Positive Prediction | Negative Prediction | |

Positive Example | TP = 100 | FP = 200 |

Negative Example | FN = 0 | TN = 10,000 |

We’ve built a 98% accurate model! Pretty, pretty good. How could we possibly improve on a 98% accurate model? The easiest way would be to write a simple script that *never *predicts any construction equipment in any of the imagery it’s shown no matter what:

Positive Prediction | Negative Prediction | |

Positive Example | TP = 0 | FP = 0 |

Negative Example | FN = 100 | TN = 10,000 |

In this case, a worse-than-useless model is “more accurate” than an incredibly useful one. Why is that?

## The Confounding Case of Class Imbalance

Class imbalance happens when the categories a model is trained to detect are unevenly distributed in the real world (which is almost always the case), and it’s one of the reasons we never use *accuracy *to describe the performance of machine learning models. It’s a special case of the more general concept in statistics of *irregular distributions*, which are famously deceptive if summarized haphazardly. The most famous illustration of this concept is Anscombe’s Quartet, which demonstrates four very different datasets that share the exact same summary statistics to a couple of decimal places.

A more recent (and fun) example is the Datasaurus Dozen from Autodesk research:

The point is: whenever you work to understand a complex dataset, like the range of outcomes from a machine learning model, you can’t *really *understand its performance by boiling it down to a few summary statistics. You have to look at the data yourself. Still, the reason people are excited about automation is that it can work at inherently inhuman scales, so sometimes you can’t feasibly look at even a small fraction of the data, which is why we still bother with summary statistics. Below are some of the more useful metrics we use to evaluate the models we create at Azavea, and the best part–underneath all of them are the same old concepts of true positive, false positive, true negative, and false negative predictions.

## Precision & Recall

The simplest summary statistics to understand that actually *are *practical are precision and recall.

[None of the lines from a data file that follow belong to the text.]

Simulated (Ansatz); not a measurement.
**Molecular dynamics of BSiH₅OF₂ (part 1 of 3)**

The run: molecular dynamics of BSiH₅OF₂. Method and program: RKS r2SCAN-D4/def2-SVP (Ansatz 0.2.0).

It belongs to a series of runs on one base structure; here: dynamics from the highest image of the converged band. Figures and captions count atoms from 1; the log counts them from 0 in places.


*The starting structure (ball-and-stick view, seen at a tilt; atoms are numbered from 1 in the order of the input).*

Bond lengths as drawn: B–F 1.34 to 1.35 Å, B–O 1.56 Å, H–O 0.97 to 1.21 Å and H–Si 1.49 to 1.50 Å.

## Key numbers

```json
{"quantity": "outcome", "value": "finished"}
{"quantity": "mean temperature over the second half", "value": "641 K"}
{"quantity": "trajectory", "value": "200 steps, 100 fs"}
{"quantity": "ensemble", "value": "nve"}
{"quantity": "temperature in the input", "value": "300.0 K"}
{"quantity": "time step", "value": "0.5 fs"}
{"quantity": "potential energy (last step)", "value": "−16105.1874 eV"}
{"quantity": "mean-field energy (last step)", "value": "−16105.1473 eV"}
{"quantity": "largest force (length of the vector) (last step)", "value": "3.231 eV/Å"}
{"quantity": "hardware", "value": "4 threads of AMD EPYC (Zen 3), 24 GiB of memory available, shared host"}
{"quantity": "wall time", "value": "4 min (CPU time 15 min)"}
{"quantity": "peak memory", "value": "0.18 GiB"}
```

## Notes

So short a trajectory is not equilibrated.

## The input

*Precision*is the percentage of guesses a model makes that are correct. You can calculate precision with a simple formula: TP/(TP + FP). In the construction equipment detection example above, our 98%*accurate*model had a*precision*of 100/(100 + 200) = 0.33.*Recall*is the percentage of true positives that a model captured. The formula for recall is TP/(TP + FN). Our construction equipment model had a recall of 100/(100 + 0) = 1.0.

Precision and recall can be plotted against each other, and generally, share an inverse relationship. A trained model can be tweaked to favor precision or recall, without having to retrain it–you simply change the threshold of “confidence” the model has in a prediction up or down to move a model further left-or-right along the precision-recall curve:

When we consult with clients, precision and recall are often useful ways of getting at the goals of a project, e.g., “Would you rather have a high-precision/low-recall model or a high-recall/low-precision model?”

## F-Score (F_{1 }Score)

Often, the most salient metric we use is called F-Score, and it’s usually the closest thing to a stand-in for overall “accuracy” we share with clients. It’s less susceptible to the vagaries of class imbalance that *accuracy *suffers from, and it’s flexible enough to accommodate a client’s preference for precision vs. recall. Technically, it’s the harmonic mean of precision and recall:

Above is the equation for F_{1} Score, where precision and recall are equally weighted. But there are any number of F-Scores; F_{0.5} Score weights precision twice as much as recall, while F_{2} Score weights recall as twice as important. Another strength of the F-measure is that it penalizes extremely poor performance in either category. If you compare three models and how they would be scored with a simple average of precision and recall vs. an F_{1 }Score, you can see what I mean. Model C has the best average of precision and recall, but is a deeply flawed model, while Model A is more balanced and scores better on its F_{1 }Score:

Model | Precision | Recall | Average | F_{1} Score |

A | 0.5 | 0.4 | 0.45 | 0.444 |

B | 0.7 | 0.1 | 0.4 | 0.175 |

C | 0.02 | 1.0 | 0.51 | 0.392 |

## Advanced & Custom Metrics

If you start reading academic deep learning papers, you’ll run across a host of other metrics not discussed here–some we see a lot include average precision, mean average precision, the Jaccard Index (more commonly referred to as intersection over union), among others. The two most important aspects of choosing an evaluation metric are:

- You are confident you understand what it’s describing.
- It aligns with your goals, i.e. a higher score is truly a more valuable model.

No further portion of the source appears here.